The Hubble Space Telescope images pinpoint three distant supernovae, which exploded and died billions of years ago. Scientists are using these faraway light sources to estimate if the universe was expanding at a faster rate long ago and is now slowing down.
Since the discovery of the expansion of the Universe by American astronomer Edwin Hubble in the 1920’s, by measurement of galaxy velocities, astronomers have tried to learn how this expansion changes with time. Until now, most scientists have been considering two possibilities: the expansion rate is slowing down and will ultimately either come to a halt – whereafter the Universe would start to contract, or it will continue to expand forever. However, new studies by two independent research teams, based on observations of exploding stars (supernovae) by ESO astronomers with astronomical telescopes at the La Silla Observatory as well as those of their colleagues at other institutions, appear to show that the expansion of the Universe is accelerating.
Distances Supernovae are Larger than Expected
The new observations show that, compared to their nearby twins, distant supernovae appear too dim, even for a Universe which has been freely coasting (i.e. with no change of the expansion velocity) for the last several billion years (corresponding to redshifts of about 0.5).
The only reasonable interpretation of these data implies that the measured distances are larger than what they would be in a “non-braking” Universe. This means that the distances to the supernovae must have increased over and above what they would have been if the rate of expansion did not change with time. This is only possible by the effect of additional acceleration, i.e., the rate of expansion of the Universe increases with time. The acceleration comes from a repulsive force. This concept was introduced by Albert Einstein, as the cosmological constant.
Definition of Supernovae
Supernovae are exploding stars. They represent the very final stages of evolution for some stars. Supernovae, as celestial events, are huge releases of tremendous energy, as the star ceases to exist, with about 1020 times as much energy produced in the supernova explosion as our Sun releases every second. Our Sun, fortunately, will not end its life as a supernova.
Currently, supernovae are only seen in galaxies other than the Milky Way. We know that supernovae have occurred in our Galaxy in the past, since both Tycho Brahe and his protege, Johannes Kepler, discovered bright supernovae occurring in the Milky Way in 1572 and 1604, respectively. And, the Chinese, and others, have records of a “guest star” occurring in 1054 in the present constellation Taurus. Today, we see remnants of all three supernovae, which appear as expanding clouds of gas, where each was originally discovered. However, no supernova has been seen in our Galaxy since Kepler’s.

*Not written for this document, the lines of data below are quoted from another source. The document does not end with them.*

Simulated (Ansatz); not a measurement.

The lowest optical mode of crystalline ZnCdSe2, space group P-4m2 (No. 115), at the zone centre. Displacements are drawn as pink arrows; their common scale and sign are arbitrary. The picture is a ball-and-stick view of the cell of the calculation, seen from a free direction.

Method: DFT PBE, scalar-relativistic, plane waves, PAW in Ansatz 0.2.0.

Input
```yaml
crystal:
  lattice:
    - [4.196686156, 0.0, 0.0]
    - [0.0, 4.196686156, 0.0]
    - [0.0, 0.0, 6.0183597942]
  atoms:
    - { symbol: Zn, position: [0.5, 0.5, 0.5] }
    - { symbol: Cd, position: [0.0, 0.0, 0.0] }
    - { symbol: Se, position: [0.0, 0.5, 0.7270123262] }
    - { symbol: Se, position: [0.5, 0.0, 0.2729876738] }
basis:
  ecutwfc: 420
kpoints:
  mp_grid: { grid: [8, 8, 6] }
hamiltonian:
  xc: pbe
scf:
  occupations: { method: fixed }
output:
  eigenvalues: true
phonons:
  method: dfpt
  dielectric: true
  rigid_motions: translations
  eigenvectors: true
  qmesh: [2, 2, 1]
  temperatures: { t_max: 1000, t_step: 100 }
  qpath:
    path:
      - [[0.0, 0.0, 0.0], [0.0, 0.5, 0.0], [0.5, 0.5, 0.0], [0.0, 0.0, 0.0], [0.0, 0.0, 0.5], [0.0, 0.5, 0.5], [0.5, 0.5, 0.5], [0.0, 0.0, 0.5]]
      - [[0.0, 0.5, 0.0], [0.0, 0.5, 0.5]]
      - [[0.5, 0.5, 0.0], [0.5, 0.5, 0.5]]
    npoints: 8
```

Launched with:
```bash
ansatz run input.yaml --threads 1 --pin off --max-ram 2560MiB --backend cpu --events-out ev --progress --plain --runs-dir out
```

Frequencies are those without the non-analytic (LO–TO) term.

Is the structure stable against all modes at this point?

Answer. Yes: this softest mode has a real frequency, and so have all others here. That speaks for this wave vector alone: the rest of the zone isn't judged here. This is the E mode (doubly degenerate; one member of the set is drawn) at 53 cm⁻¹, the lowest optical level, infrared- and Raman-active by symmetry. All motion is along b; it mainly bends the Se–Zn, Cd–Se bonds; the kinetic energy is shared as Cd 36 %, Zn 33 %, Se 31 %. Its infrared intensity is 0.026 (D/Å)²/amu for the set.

A star can go supernova in one of two ways:
- Type I supernova: star accumulates matter from a nearby neighbor until a runaway nuclear reaction ignites.
- Type II supernova: star runs out of nuclear fuel and collapses under its own gravity.
Causes of Supernova
The first type of supernova happens in binary star systems. Binary stars are two stars that orbit the same point. One of the stars, a carbon-oxygen white dwarf, steals matter from its companion star. Eventually, the white dwarf accumulates too much matter. Having too much matter causes the star to explode, resulting in a supernova.
The second type of supernova occurs at the end of a single star’s lifetime. As the star runs out of nuclear fuel, some of its mass flows into its core. Eventually, the core is so heavy that it cannot withstand its own gravitational force. The core collapses, which results in the giant explosion of a supernova. The sun is a single star, but it does not have enough mass to become a supernova.
There are several important implications from this new result. The corresponding, deduced age of the Universe, now about 14,000 – 15,000 million years, no longer conflicts with that of the oldest known stellar objects in globular clusters. Moreover, the spatial geometry of the Universe appears to be “flat” – this is a strong confirmation of inflation a short phase of very rapid expansion in the very early Universe.
There is a profound philosophical repositioning of humankind implied by this result. This follows the first step which was taken by Copernicus who in the mid-sixteenth century dislodged us from the centre of the Universe. Not only does the material from which the visible galaxies, stars, the Earth and its inhabitants are made comprise only a small fration of the gravitating mass in the Universe. There is now a new component, the “dark energy” which joins the “dark matter” in shaping the large-scale geometric and dynamical structure.
Clearly, more observations are needed to further support the findings described here. They will soon be forthcoming, especially from new and large telescopes like the ESO Very Large Telescope (VLT) that has recently delivered its first, impressive results.
But already now, on the verge of the new millennium, we are having a first glimpse of extremely exciting and fundamental aspects in the continuing human quest for the deep truths of nature.